We can now adapt the archive to the provider and watch the archive collecting
the best replicators when pulling replicators out of the provider::

  >>> archive = EliteArchive(OrderedPool())
  >>> archiver_provider = ProviderFromEliteArchive(archive, provider)
  >>> archive
  EliteArchive([])

  >>> archiver_provider.next()
  EvaluatedReplicator(cs=4, ev=3)
  >>> archive
  EliteArchive([EvaluatedReplicator(cs=4, ev=3)])

  >>> archiver_provider.next()
  EvaluatedReplicator(cs=2, ev=6)
  >>> archive
  EliteArchive([EvaluatedReplicator(cs=2, ev=6)])

  >>> archiver_provider.next()
  EvaluatedReplicator(cs=5, ev=5)
  >>> archive
  EliteArchive([EvaluatedReplicator(cs=2, ev=6)])

  >>> archiver_provider.next()
  EvaluatedReplicator(cs=1, ev=8)
  >>> archive
  EliteArchive([EvaluatedReplicator(cs=1, ev=8)])

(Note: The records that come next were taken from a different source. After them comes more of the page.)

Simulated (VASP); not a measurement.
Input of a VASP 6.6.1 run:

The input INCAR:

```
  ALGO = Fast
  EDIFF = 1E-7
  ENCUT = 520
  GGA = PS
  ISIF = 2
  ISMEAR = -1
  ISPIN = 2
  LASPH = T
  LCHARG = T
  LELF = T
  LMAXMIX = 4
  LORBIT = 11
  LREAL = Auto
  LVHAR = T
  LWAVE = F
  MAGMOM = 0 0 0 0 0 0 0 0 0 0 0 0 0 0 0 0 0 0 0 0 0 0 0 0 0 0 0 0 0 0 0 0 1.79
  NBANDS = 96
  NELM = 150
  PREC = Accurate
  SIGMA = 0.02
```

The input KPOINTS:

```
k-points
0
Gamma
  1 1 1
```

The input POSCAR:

By going on that way, the archive will finally start to collect the maximally
rated replicators (with and evaluation of 10) and then start to collect all the
possible candidate_solution without redundancy::

  >>> def pull(number): list(islice(archiver_provider, number))
  >>> pull(20)
  >>> archive
  EliteArchive([EvaluatedReplicator(cs=5, ev=10),
                EvaluatedReplicator(cs=1, ev=10)])

  >>> pull(50)
  >>> archive
  EliteArchive([EvaluatedReplicator(cs=5, ev=10),
   EvaluatedReplicator(cs=1, ev=10),
   EvaluatedReplicator(cs=3, ev=10),
   EvaluatedReplicator(cs=2, ev=10),
   EvaluatedReplicator(cs=4, ev=10),
   EvaluatedReplicator(cs=0, ev=10)])